A few weeks ago, my 11 year old daughter came downstairs and told me, "Dad, I want a new phone."
"Uh-huh, Critter. Let me know how that works out for you."
We got her a phone last year. I was pretty much against it at the time, and I still have distinctly mixed feelings about it. But she's involved in more after-school & extra-curricular things. She calls us when she needs to be picked up from the stables. She can ring us when she needs to stay later at the library. And we can use "Where's my phone" apps to check in on her progress when she's biking around. The phone is handy, and she's responsible with it. She's never lost it, and she doesn't text or talk like crazy on it. I'm just old-fashioned enough to begrudge giving a kid a phone.
We got her an older iPhone in one of those "free extra phone" deals when my Bride renewed her contract. It's serviceable. She doesn't have her own account. And she has to ask us to buy or download anything. The deal has been that if she breaks or loses it, she gets to pay for the replacement. And I get all the passwords, forever. And the stated assumption that I will read every mail, text or note. I'm in IT. I can do that.
The phone she has is definitely slow, and it's more than one generation out of date. But whatever. It's a phone. And it's perfectly capable of doing phone-ish things. So when she came downstairs and said she 'needed' a new phone. I just laughed.
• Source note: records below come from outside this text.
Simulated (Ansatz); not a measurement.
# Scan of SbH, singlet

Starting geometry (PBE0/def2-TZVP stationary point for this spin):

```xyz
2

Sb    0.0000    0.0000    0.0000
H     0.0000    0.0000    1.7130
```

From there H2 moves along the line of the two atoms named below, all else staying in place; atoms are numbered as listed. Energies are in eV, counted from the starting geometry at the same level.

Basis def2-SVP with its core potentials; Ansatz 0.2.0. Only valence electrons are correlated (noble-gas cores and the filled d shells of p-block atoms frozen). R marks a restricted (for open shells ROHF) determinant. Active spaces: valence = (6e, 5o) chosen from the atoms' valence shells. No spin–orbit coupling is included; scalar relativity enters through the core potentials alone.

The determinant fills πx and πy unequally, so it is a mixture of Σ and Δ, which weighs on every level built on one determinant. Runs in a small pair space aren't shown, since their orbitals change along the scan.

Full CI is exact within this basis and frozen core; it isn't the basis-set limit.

"Go ahead an buy whatever phone you can afford, kid."
"Ok. I'm going to get the gold iPhone 5s."
"OK, Sweeti -- Wait. What?"
She pulled out a hand drawn chart & a wad of bills from her pocket and started counting. She had calculated how much she'd need for the phone, the case she wanted, and sales tax, and made up a hand drawn spreadsheet.
Let's be clear: Our kids have never received an allowance. And that's not about to change. Any money the Critter gets comes from collecting, boxing and selling eggs to our neighbors at three bucks a dozen, the occasional farmer's market scheme (she has sold duct tape wallets and doll blankets she had made a few times), and a little bit of birthday money from the grandparents. Occasionally, I might throw her a few bucks to wash my car. (Very occasionally. I don't remember to wash my car more than once a year or so).
And? We make her take 1 out of every 3 dollars, and put it in the bank.
When she was done counting, she had over $300 in a pile. This kid has more disposable income at 11 than I did when I was 31.
But instead of the ~$100 dollars that would've gone into the bank, she kept back only $175. The rest she said would go into savings. Then she colored in her chart and hung it next to her bed with some stern warnings for herself.
She printed out a picture of the phone she wanted, and tucked it into her own duct-tape wallet. "As a reminder," she told me. "That way, whenever I go to spend money, I'll see it, and maybe think more about saving the money instead."
Then she went to the library and checked out a couple of books on small business ideas for kids, and announced to our friends that she was available to help tutor their young children. She talked to the Boy's tutor about techniques and started lining up gigs at $6 an hour.